A sympathetic but—for once—not fulsome study by the former Far Eastern correspondent for the London Economist and author of Franco (1968) and De Gaulle (1974). Crozier cheerfully describes Chiang as anything but a democrat or a resolute opponent of the Japanese. He attributes his fall to his “narrowly military” methods and to the restraint of the US in giving him aid. Often painted as heir to the liberal, modernizing nationalist Sun Yat-sen, Chiang was, according to Crozier, never a trusted collaborator of Sun’s; his base of power rested on Shanghai gangsters as well as on military forces. Americans were kept from learning about the central importance of his “Blue Shirt” shock troops; but, as Crozier writes, Chiang “had developed an admiration for fascism and Nazism” and

the outcome of this interest in Nazism was the formation of a fascist-type elite, numbering at 10,000 members, known as the Blue Shirts. The whole country was to be militarized from the kindergarten to the grave.

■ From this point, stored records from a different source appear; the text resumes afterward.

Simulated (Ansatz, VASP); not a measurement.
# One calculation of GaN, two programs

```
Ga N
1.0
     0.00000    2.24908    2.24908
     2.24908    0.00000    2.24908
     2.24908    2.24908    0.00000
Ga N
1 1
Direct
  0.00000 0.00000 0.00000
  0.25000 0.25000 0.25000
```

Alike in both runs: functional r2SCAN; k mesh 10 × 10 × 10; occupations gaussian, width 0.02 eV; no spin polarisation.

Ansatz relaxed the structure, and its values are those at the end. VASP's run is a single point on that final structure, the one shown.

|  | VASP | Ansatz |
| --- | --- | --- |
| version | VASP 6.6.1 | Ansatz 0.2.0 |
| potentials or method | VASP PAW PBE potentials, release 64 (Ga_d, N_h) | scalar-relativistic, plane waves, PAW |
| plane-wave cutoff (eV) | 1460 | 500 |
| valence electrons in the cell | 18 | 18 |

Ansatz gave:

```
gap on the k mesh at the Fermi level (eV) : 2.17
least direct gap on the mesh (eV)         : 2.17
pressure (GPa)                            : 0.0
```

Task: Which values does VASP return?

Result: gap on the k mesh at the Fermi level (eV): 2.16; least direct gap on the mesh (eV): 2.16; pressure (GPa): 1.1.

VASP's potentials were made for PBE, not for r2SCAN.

The English translation of Chiang’s wartime tract, China’s Destiny, remained classified as secret by the State Department because it was so “anti-Western and anti-liberal.”

This biography emphasizes two reasons why Chiang did not become what Crozier calls a real tyrant: his failure to gain genuine control of regional power centers in the 1920s, and his refusal to fight the Japanese instead of the Communists in the 1930s, which lost him popular tolerance. Unfortunately, the account of relations between Chiang and the US does not go much beyond the familiar stories of General Stilwell’s complaints about “the Peanut” and the State Department’s follies in viewing Mao as an “agrarian reformer.” Chiang’s Formosan years are seen largely as successful ones by Crozier. “Except on certain questions, such as anti-Communism, the personality of the President, or Taiwanese independence,” he smoothly writes, “the press was remarkably free….” We are left knowing a good deal more than we did about the man, but not about “the loss of China.”